Backup QB leads Shores to state title

By Robby Swanker

Staff Writer


In the game of football, it obviously takes a team to win. One player cannot win a championship alone.

In the case of Shores’ football team, it didn’t just take team; it took a bunch; more specifically Brady’s Bunch.

Junior Brady Rose, who was thrust into quarterback action at the beginning of the 57-56 semifinal win over Walled Lake Western when starting QB Caden Broersma was injured, led the Sailors to the school’s first football state title at Ford Field on Friday, Nov. 29.

Rose, listed as 5-foot-7, 145 pounds, followed up his five-touchdown semifinal performance with another solid all-around game in Shores’ 35-26 victory over Detroit Martin Luther King in the Div. 2 finals. He finished with 90 rushing yards and three TDs; plus, he completed 8-of-11 passes for 122 yards and a score.

“We lose our all-state quarterback who played in this game last year and came up short, and then a backup quarterback comes in and leads us to our first state championship ever,” coach Matt Koziak said. “Our offense didn’t change at all. We may have ran more option, but as far as our playbook shrinking, not at all. Brady has one of the best football IQ’s of anyone I have ever coached.”

The Sailors, playing in the state finals for the third time in school history, had to overcome adversity going up against a powerhouse of King, which was shooting for its fourth state title in five years. King also had at least three players with Division-I offers, which made critics believe that Shores had no chance to win this game.

“People go back to our getting whooped by Muskegon [a 53-0 loss in week eight],” Koziak said. “(The Big Reds are) a great football team. I know it sounds crazy, but it was one of the best things that happened to us. It humbled us, it made us dig a little deeper and understand we might not be as good as we think we are without doing the little things.”

In the state title game, the Sailors dominated early, scoring on their first drive with a 1-yard rushing touchdown from Rose.

After senior Cam Sobish’s sack caused a King fumble, Rose and his offense took advantage and drove down the field and capped it off with an 18-yard touchdown run by senior Tre Hatcher, going up 14-0 early in the second quarter.

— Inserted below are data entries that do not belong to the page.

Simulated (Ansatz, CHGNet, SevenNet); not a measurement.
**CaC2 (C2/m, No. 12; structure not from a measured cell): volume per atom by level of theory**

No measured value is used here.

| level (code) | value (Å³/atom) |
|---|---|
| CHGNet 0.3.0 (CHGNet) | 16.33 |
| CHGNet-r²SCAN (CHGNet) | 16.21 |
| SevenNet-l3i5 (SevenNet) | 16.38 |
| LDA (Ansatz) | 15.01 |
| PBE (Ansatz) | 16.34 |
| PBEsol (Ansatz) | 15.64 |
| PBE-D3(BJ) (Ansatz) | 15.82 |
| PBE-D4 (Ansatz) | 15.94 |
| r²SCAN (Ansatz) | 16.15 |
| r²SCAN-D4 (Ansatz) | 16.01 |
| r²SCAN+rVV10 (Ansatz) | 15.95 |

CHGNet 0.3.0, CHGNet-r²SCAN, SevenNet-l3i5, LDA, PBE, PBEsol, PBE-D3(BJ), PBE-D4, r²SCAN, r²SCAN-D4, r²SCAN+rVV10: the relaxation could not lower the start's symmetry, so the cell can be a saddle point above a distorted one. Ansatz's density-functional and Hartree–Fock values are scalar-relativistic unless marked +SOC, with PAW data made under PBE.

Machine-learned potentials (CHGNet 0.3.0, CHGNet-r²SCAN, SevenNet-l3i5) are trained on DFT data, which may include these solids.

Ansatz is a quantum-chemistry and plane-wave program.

“After my touchdown, I thought the game was ours,” Hatcher said. “We stopped them, and we scored again, so I thought it was our game to win as long as we kept applying pressure.”

After King made it 14-6, Rose scored another 1-yard TD with 3:29 left in the first half to make it 21-6; however, the Crusaders made it 21-12 at halftime with a touchdown with 25 seconds before the half.

In the third quarter, King struck first, cutting the lead to 21-20.

Later in the third quarter, King’s freshman quarterback Dante Moore, who is being recruited by D-I schools, made a mistake by throwing into the proximity of Rose, who came up with a momentum-boosting interception.

“I was in man coverage, and the guy I was covering ran an out route, so I passed him to our shallow guy and sat in the middle and read the quarterback’s eyes,” said Rose, who also plays safety.

Driving down the field and building confidence, the Sailors were faced with a crucial fourth and five from King’s 17-yard line. Senior Jaylen Hopson caught a pass from Rose and galloped into the endzone, stretching the lead to 28-20.

Early in the fourth quarter, Maryland commit Peny Boone burst through the Sailor defense and charged his way to a 66-yard touchdown, again cutting the lead, making it 28-26.

The Sailors would then methodically march down the field, keeping possession of the ball for 8:40 minutes until Rose scored from the King 2-yard line, advancing the lead to 35-26.

“On our last drive, I knew we needed a score to finish the game,” senior lineman Derek Pennell said. “We kept grinding and cutting time of the clock and finished it with a score. After this, I knew we had it.”

On King’s final drive of the game, senior Kolbe Torvinger put an end to any comeback with an interception with 36 seconds left. The Sailors took a knee to seal the first state title in Shores’ history.

Rose, adding on to his impressive offensive performance, notched a team-high 10 tackles on top of his interception. Trovinger and sophomore Jeff Lenartowicz added seven tackles apiece while Sobish and junior Gary Humphrey made five stops each.

“I still don’t think it’s set in,” Koziak said in the press conference after the game. “It will set in 10 years from now, a year from now, I don’t know. What these young kids did and what they had to overcome in the playoffs, it’s unbelievable.”